So why doesn’t it work? Besides being monumentally stupid, I mean.

The Hunger Games” (girl, dystopia, contests, remaining empathetic in an environment that fosters ruthlessness) opened in March 2012 and grossed more than $152 million in its first three days on its way to a $400 million domestic box office. Its 2013 sequel did even better: $424 million and the No. 1 movie of the year. This thing? Created on the heels of that? Another sweet/tough girl in a ruthless dystopia? It opened to $54 million and died. Its total domestic gross, $150.9 million, doesn’t even match the first three days of the other. Why? Besides this one being monumentally stupid, I mean.

Written byEvan Daugherty
Vanessa Taylor
Directed byNeil Burger
StarringShailene Woodley
Theo James
Ashley Judd
Jai Courtney

Is it the lead? Shailene Woodley, bless her heart, is a helluva actress, and her face can crumple in pain like no one’s business, but she seems a little less sturdy than Jennifer Lawrence’s Katniss. You buy J Law kicking ass and taking names. Shailene’s Beatrice, shortened to Tris, is all wide eyes and vulnerability. She can’t even punch a bag with any force. She’s no leader of an underground movement that will upset the balance of things.

Is it the balance of things? In the beginning, we’re told there was a terrible war, and that the rest of the world was destroyed, but fortified cities like Chicago remain; and that the remnants of humanity were “divided into five groups, factions, to keep the peace.” Right. Because nothing keeps the peace like dividing humanity into separate groups.

Is it the groups? This is how humanity is divided:

  • Erudite: “They know everything”
  • Amity: Kind farmers
  • Candor: The honest
  • Dauntless: The brave and reckless
  • Abnegation: Selfless

And who rules this dystopia? Abnegation, of course. You imagine the scene. “All of you dressed in gray? Who don’t care about yourselves? You’re in charge.” Not the thinkers, not the doers, and not the honest, who, here, are kind of like assholes. They’re like lawyers, aren’t they? Their symbol is the scales of justice. No matter. Abnegation rules. Because that’s how you keep the peace: divide the world into five groups and put the weakest people in charge.

Jumping off trains

So Beatrice starts out as Abnegation, like mom and pops (Ashley Judd and Tony Goldwyn), but she’s ... confused. She feels like there’s more to life than being just one thing. Sometimes she doesn’t know where she belongs. So it’s like high school. Or high school.
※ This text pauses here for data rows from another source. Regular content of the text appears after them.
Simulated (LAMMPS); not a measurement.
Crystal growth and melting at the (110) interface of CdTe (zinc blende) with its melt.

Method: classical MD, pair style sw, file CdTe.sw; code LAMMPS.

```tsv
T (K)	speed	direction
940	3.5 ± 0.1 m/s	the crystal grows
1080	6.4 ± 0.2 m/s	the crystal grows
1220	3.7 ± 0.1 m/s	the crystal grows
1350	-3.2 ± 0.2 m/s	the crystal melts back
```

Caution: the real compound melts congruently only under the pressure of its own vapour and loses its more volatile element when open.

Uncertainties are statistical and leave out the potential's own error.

How do you wind up in a faction? At a certain age (18?), you take a test, which indicates which faction you belong to. But even after that, you still choose your faction at a blood-dripping ceremony. I never got this. What’s the point of the test if you still have to choose? And how many people choose something other than their test? And what does that indicate? And are they tracked by the authorities? Or is that not Abnegation’s way?

Moot point for Tris. When she wakes up from her test her test-taker (Maggie Q) is freaked. She tells her, “Your results were Abnegation ... and Erudite ... and Dauntless.” This is “extremely rare.” It’s called “divergent.” Don’t tell anyone.

So why did you just tell her?

What happens to divergents? They’re killed. To keep the peace. Because who needs someone who can unite factions?

Anyway, Beatrice now has to choose without a proper test, and for some reason—because she’d always admired them?—she drips blood onto Dauntless. And off she goes with Dauntless, who spend their days jumping off and on of el trains. Because Dauntless.

In her training, Beatrice reveals herself to be brave and smart (and selfless and honest), but she’s not that strong. There are contests, and she keeps losing, and is in danger of being drummed out of Dauntless and winding up with the wretched refuse that is the factionless. All of this takes place in Dauntless’ domain, which resembles a prison mixed with an archeological dig. She makes a few friends (Zoë Kravitz, formerly Candor), and a few enemies (Miles Teller, also formerly Candor). The trainers are Eric (Jai Courtney), a total asshole, and Four (Theo James), a kind of asshole but with nicer lips, so he becomes The Love Interest. He takes a subtle/not-so subtle shine to Tris. He’s also—third-act reveal—divergent himself.

Decking Kate Winslet

So what’s the story beyond the training? There’s an attempted coup, of course. Because some idiot put the weakest people in charge. I think that might’ve been author Veronica Roth. Who’s like 6 years old, according to Wikipedia.

After the training and the graduation, Tris and Four, together with mom and pops, work to prevent a coup by the sneakier elements of Erudite (Kate Winslet, working below her pay grade), and Dauntless (Meki Phifer, working at about his). Tris gets to punch Kate Winslet, and the rag-tag elements that prevent the coup take the el out of town and look into a sequel-filled future. That’s the studio’s plan anyway: this one, its sequel, and the final book cut into two movies to double the box office. What studios now call “The usual.” Moviegoers might have other ideas.

Pull back a moment. What does this story remind you of? This story: a few well-trained soldiers protecting the weak from evil, power-hungry thinkers? What is that?

It’s almost every movie ever made.

If Tris, or director Neil Burger, had only chosen Candor.